Speakers at Rome conference discuss ways to draw converts without watering down the faithRather than hitting people over the head with a plank by emphasizing the concept of “sin,” evangelists “need to ask people ‘Are you really happy?'” says Janet E. Smith, the Father Michael J. McGivney Chair of Life Ethics at the Sacred Heart Major Seminary in Detroit. “It’s not so much preaching sin, it’s preaching reality. The word ‘sin’ is a warning sign…. We’re calling people to a fuller vision of what God has called for people.”
Smith’s remarks reflected the consensus of a group of experts who will be speaking at a Rome conference on the eve of the Ordinary Synod on the Family. Catholics, it was agreed, need to continue upholding the truth about human nature and and not be afraid of scaring away possible converts.

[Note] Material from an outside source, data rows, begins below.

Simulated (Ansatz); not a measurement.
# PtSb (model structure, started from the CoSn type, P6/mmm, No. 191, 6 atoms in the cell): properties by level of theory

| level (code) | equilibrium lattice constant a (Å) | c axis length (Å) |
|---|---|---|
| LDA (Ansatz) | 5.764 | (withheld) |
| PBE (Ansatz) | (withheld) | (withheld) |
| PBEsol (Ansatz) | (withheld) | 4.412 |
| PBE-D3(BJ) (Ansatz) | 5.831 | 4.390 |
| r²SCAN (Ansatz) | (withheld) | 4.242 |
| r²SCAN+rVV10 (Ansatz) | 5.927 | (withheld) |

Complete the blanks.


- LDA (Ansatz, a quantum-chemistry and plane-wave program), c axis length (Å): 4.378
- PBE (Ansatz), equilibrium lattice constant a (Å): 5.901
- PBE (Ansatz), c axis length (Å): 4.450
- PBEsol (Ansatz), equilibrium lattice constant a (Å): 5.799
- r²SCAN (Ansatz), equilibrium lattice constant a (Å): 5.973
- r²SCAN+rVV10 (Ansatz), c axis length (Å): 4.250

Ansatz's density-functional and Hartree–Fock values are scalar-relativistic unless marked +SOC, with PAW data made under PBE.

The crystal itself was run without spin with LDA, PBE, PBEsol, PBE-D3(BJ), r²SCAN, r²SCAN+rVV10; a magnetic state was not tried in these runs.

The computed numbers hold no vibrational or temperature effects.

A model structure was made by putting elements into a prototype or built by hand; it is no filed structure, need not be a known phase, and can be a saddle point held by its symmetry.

The conference, Living the Truth in Love: Addressing the pastoral needs of men and women with homosexual tendencies, will be held at the Angelicum Oct. 2, and will discuss the need for a perspective that deepens respect, compassion and sensitivity when considering the pastoral care of those with same-sex attractions.
Asked if Pope Francis, on his recent visit to the United States, signaled ways in which the Church could reach out to those who disagree with her teachings on sexuality, Mark Brumley, president of Ignatius Press, which is sponsoring the conference, said the Pontiff’s own choice of words offers an answer.
“Every time he talked about the subject of the family, he approached the subject of the family with the idea that the family is built on marriage, and marriage is the relationship between one man and one woman,” Brumley said.
Janet Smith, the Father Michael J. McGivney Chair of Life Ethics at the Sacred Heart Major Seminary in Detroit, said that although the Pope did not tackle the issue of homosexuality head-on, he sent a clear signal that he supports those who are fighting for conscience rights in a society where same-sex “marriage” is now legal.
“He didn’t hit the issue head on, except for this extraordinary recent news that he had a private meeting with Kim Davis,” Smith said, referring to the embattled Kentucky county clerk who refuses to sign marriage licenses for same-sex couples. “Obviously he’s not endorsing everything, and who knows how much he really knows of all the complexities of what it is for a country clerk to be signing a marriage license. But in his very personal way, again, he signaled something by meeting with a woman who (and she’s not a Catholic) bravely stood up for religious liberty, for the rights of conscience against the imposition of an unheard of concoction of marriage. It’s kind of spectacular. It’s one of those little nuggets or treats at the end of a meal that you didn’t know was coming.”
Earlier in the press conference, Smith said that people with same-sex attraction are “our brothers and sisters and we do love them. We want them to experience the joy of living a life of holiness.” She said that the challenge of the synod, which begins Sunday is to “make clear that you are never being loving and compassionate unless you speak the truth. At the same time, those who speak the truth need to provide a very loving, warm, compassionate world in which those who are struggling with the truth can find the help and the companionship that they need.”
Brumley pointed out that the three most recent popes—John Paul II, Benedict XVI and Francis—have all written that true doctrine is inherently pastoral.
“It’s the teaching of Christ communicated to us through the Church,” he said. “It’s part of the Church’s pastoral outreach to communicate the fullness of the Church’s teaching, not just the pieces we like, not just the pieces that resonate with certain elements in the wider culture.
Other speakers at the conference will include Cardinals Robert Sarah, prefect of the Congregation for Divine Worship and the Discipline of the Sacraments, and George Pell, prefect of the Secretariat for the Economy at the Vatican; Dr. Paul R. McHugh, director of the Paul McHugh Program for Human Flourishing at Johns Hopkins University; and several people who have left the homosexual lifestyle.